By Dr. Matthew B. James


Forgiveness is a theme we sometimes visit around the holidays and is especially important to practice at the start of a new year. For many, the New Year brings with it feelings of motivation, rejuvenation and hope. It is crucial to explore and apply forgiveness to truly conquer last year’s shortcomings and achieve the goals accompanying a new year. Clients tell me it is also a time of reflection for what could have been, or even should have been.

Much of the literature and articles I have seen on forgiveness deals with forgiving others. I believe this is important and in fact teach a specific process in my Huna workshops called ho`oponopono, which literally means to make something doubly pono. Though pono is a word that does not have a specific English translation, the closest word is right, but not as in ‘you are right and I am wrong.’ Pono is the feeling of congruency and calmness that we have all experienced at some point. The sense that everything feels ‘right,’ like feeling so at peace with a person or situation that nothing needs to be said. That is pono.

Through the process of ho`oponopono, I have taught many people to become pono (right) with others. Yet the truth is that we need to learn how to forgive ourselves first. My wife and I were talking about this concept a couple of days ago, and we both admitted we were once very guilty of self-judgment, beating ourselves up for something we should have done or could have done.

My wife feels she was particularly good at harsh self-criticism in the past. As she gained new insight and wisdom about life, her tendency was to pick apart her past behaviors and actions. She shared a specific story that illustrates this:

A few years ago, we were out to dinner with our son, my brother, and my parents. At the next table a child was watching a DVD on a mini-player. My wife made a comment that, when she was brought up, she would not have been allowed to do that. Dinner was for dinner, not for watching TV. “Furthermore,” she explained, “our son is almost always well behaved and never needs anything like this.”
At the time, I didn’t think much of this. About a week or so ago, my wife, my new ten-month-old daughter, and our mothers went to dinner (oddly enough at the same restaurant). During the dinner, our usually well-behaved daughter decided to test her vocal abilities, and to her delight, she found a new range.

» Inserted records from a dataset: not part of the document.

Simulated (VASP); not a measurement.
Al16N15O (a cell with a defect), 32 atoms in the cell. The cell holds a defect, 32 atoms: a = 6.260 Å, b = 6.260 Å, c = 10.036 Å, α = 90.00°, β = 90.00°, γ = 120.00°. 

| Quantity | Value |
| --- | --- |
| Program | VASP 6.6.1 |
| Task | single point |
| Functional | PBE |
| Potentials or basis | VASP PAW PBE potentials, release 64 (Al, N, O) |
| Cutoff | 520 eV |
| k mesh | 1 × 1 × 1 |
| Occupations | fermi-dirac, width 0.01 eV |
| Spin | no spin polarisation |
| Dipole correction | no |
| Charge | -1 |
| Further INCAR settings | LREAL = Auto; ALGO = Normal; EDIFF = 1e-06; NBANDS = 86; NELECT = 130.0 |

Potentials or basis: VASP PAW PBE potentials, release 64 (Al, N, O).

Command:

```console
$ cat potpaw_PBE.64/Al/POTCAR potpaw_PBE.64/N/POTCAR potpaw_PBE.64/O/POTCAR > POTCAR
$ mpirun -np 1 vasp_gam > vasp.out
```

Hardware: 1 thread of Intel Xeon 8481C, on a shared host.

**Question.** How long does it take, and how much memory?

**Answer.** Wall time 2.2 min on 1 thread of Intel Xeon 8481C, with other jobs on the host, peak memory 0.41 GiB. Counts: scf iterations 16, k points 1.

Nothing calmed her down! So, my mother-in-law walked her around the restaurant until she relaxed a bit and finally went to sleep. When the screaming began, the first thing my wife remembered was being judgmental of the child watching the DVD years before. She also remembered thinking at the time that it was an inappropriate behavior. And yet, as our daughter’s screaming was occurring, she wished she had a DVD copy of The Wiggles right then!

At the time, my wife did not understand why the other parents were showing the child the DVD. She had no idea if the DVD was helping the child remain calm, or if it was an unnecessary distraction. But my wife did remember feeling judgmental, rather than compassionate. In Huna this is what we would call hala, which means to miss the path or err by omission.

Now that an experience of needing to distract a child in a restaurant had occurred, she had new insight. My wife proceeded to tell herself how wrong it was to have said and thought those things about the other child and his parents. And she caught herself beginning to be self-critical for her judgmental behavior, which occurred in the past at a time when she simply did not understand the dynamics.

But my wife has come to realize that it is counter productive to beat yourself up about something you have already done — even more so about a behavior or action based on an omission (i.e. not knowing something).

Huna has taught both of us that life is about learning. Since there is an infinite amount of information in the universe, there is always going to be something new to learn. Each time we learn something, we have to remember there is a reason for the learning and something we are meant to do with the learning.

We are meant to use the new knowledge to change our actions and behaviors in the future for the better. The new knowledge is meant to help us holomua or imua, which means to move forward, proceed, or progress.  It is not meant to be used to review the past and beat ourselves up for what we should have or could have done. It’s okay that we notice those things from the past, but we have to remember they have already happened and cannot be re-done.

Another way to look at this is that people are doing the best they can with the current resources they have. We are always going to receive resources in the future. Of course if we had them in the past, we would have acted differently. However, we did not have them in the past. We have them now. So these new resources are for now and for the future.

The first step in forgiving yourself, if you come across a memory where you think you should have acted in a different way, is to remember to say, “At the time, I was doing the best I could with what I knew and what I had.” And, at the same time, incorporate the new knowledge to change your future behaviors so you may holomua.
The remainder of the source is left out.